“An Iranian’s vision of Jesus’ life stirs debate,” (from 29 April) brings some thoughts to mind. Firstly, it tends towards treating the presentation of the Islamic view of Jesus (عيسى,`Issa) as if it were any different than presenting the Christian view of Jesus. In what way is this film different than Passion of the Christ? Few Westerners will probably see this movie, though this has not stopped some Christian writers/bloggers from angrily commenting on it, where as many thousands of Muslims saw Passion of the Christ with little controversy. The Catholic version of Jesus’ story is in direct conflict with the Muslim one; Muslims nevertheless watched the film where ever it was available, as it depicted the life of a Muslim prophet albeit from a different perspective. There was at least one Muslim actor in the film. Since Christians regard Jesus as the Messiah, many of them will probably take this view as an insult, as is mentioned in the article. The article presents the film’s sense of Jesus as if it were novel. It is not. It has been the view of Jesus for millions, and now about a billion or so, Muslims for a thousand odd years. It is an interesting perspective on the Muslim Jesus.

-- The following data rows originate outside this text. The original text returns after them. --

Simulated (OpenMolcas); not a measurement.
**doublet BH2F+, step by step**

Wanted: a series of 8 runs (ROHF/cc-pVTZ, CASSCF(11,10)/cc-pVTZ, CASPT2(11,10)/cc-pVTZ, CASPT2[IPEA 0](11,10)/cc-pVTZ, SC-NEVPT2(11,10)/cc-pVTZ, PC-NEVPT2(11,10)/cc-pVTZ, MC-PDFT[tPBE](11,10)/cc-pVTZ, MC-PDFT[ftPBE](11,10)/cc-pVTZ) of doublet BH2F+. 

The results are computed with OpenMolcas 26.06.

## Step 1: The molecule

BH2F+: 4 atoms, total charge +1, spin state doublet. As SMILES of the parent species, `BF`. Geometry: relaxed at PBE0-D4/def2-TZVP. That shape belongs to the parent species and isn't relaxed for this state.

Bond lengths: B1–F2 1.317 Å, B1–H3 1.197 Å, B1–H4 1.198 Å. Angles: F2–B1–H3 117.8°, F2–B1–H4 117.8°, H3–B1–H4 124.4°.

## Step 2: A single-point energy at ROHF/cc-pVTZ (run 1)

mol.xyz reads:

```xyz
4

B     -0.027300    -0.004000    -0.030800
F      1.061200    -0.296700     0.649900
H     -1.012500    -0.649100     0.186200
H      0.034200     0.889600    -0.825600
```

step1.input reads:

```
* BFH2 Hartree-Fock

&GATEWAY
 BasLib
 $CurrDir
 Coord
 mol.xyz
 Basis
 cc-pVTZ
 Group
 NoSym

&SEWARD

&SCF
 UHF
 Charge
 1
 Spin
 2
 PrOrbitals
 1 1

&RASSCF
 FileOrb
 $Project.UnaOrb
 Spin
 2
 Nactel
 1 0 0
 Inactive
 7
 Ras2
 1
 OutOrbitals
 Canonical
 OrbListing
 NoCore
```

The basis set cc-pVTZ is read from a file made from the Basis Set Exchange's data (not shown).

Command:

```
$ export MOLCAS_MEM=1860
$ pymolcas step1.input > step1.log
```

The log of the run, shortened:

Secondly, it seems rather surprised that an Iranian film would make use of a rather “Western” physical template for the appearance of Jesus. There is no discussion of the theological views of the depiction of prophets, a quite lively debate among Muslims and between them and non-Muslims. All Muslims agree that depictions of Muhammad, the messenger of God, should not be made, though they disagree on to what extent this should be followed. Some Muslims, especially conservative Sunnis, go further and take issue with the depiction of any prophets, including Muhammad’s companions. During the Cartoon crisis, I recall hearing more than one interviewed protester stating that he was not only opposed to the depiction of Muhammad, but “all prophets” as well, including Jesus specifically. I wonder how these men would react to this depiction Jesus. Shias tend to disagree with Sunnis on issues of iconography and quite often display prominently depictions of such figures as the Imams`Ali, Husayn, and so on. Muhammad is never depicted in the iconographic manner that these fellows are. I bring this up because, as the film is an Iranian production, it is fair to presume that it will follow Iranian Shia religious cultural norms. The depictions of Islamic historical figures seem to always follow a similar template: long hair, excessively fair skin, and angular Caucasian features. These are identified with purity, piety, beauty, and other desirable traits in most Middle Eastern cultures. The cast of actors in the excellent 1977 film Al-Risala (“The Message,” known in English as Mohammad, Messenger of God) consists of actors generally following this template, excepting of course Bilal bin Ribah, who was portrayed by Johnny Sekka in the English language version and by a Sudanese actor in the Arabic language version. The Iranian actor playing Jesus in Jesus, Spirit of God has redish hair and very European features. The Western interpretation of Jesus has currency the world over, largely due to the dominance of Western popular culture (through conquest and resultant missionary efforts, and popular culture). In any event, the article reminded me of this post at the Angry Arab:
It should be remembered that many Arabs and Iranians look quite Western. While giving a Power Point on the Ba`th in Syria, a classmate asked, quite seriously, “How did a white guy get to be the President of Syria?” She was referring to Hafiz al-Assad. I responded that this happened in the way that a black man became president of Egypt (Anwar Sadat): by purely undemocratic means.